Elaboration of the PostgreSQL sort cost model

Column order matters

and

Jul 01, 2024

This post debates the current sort cost model, identifies its shortcomings, and proposes a new, more comprehensive model that expands the scope of the optimiser search. Designing this post for developers, we've intentionally used terminology derived from PostgreSQL internal code, which may sometimes be unclear to newcomers.

The background of this work lies in the long story of the GROUP-BY optimisation feature development: reverted in 2023, it ended up its way in the core in 2024. But only a tiny part of the feature was accepted. Challenging by the reason of "Embrace a down-to-earth attitude," we have tried to analyse the situation before the next attempt.
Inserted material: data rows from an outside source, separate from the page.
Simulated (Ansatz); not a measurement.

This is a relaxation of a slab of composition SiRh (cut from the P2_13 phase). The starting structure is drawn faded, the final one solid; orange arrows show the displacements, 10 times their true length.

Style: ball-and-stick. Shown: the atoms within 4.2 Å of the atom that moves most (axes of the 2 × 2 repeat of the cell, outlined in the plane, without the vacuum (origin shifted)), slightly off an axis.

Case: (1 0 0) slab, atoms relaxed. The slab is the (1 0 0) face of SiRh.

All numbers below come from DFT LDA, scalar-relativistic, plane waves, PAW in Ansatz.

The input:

The current development code can be found in the GitHub branch of the Postgres Professional's public Postgres fork.

Introduction

In the current implementation of the PostgreSQL optimiser, the complexity of sorting is determined only by the number of incoming tuples, also known as "tuples". While a logical and reliable solution, such a model does not consider the composite nature of the tuple and the number of duplicates in the input data. Moreover, the hash aggregation cost model already employs the number of columns in a tuple and statistics on the number of duplicates. At the same time, in searching for the optimal plan, the optimiser often has the freedom to choose the order of the columns in the resulting tuple of an operation.

An example is the GROUP-BY operation - one of its execution algorithms requires pre-sorted data. Also, the MergeJoin operator can change the order of expressions in the join clause and optimise the plan by considering different sortings of the left and right inputs. Having the ability to differentiate by cost between various possibilities for such sorting, the optimiser can reasonably choose the order of clauses in the grouping operator and discover more optimal alternatives for the query plan.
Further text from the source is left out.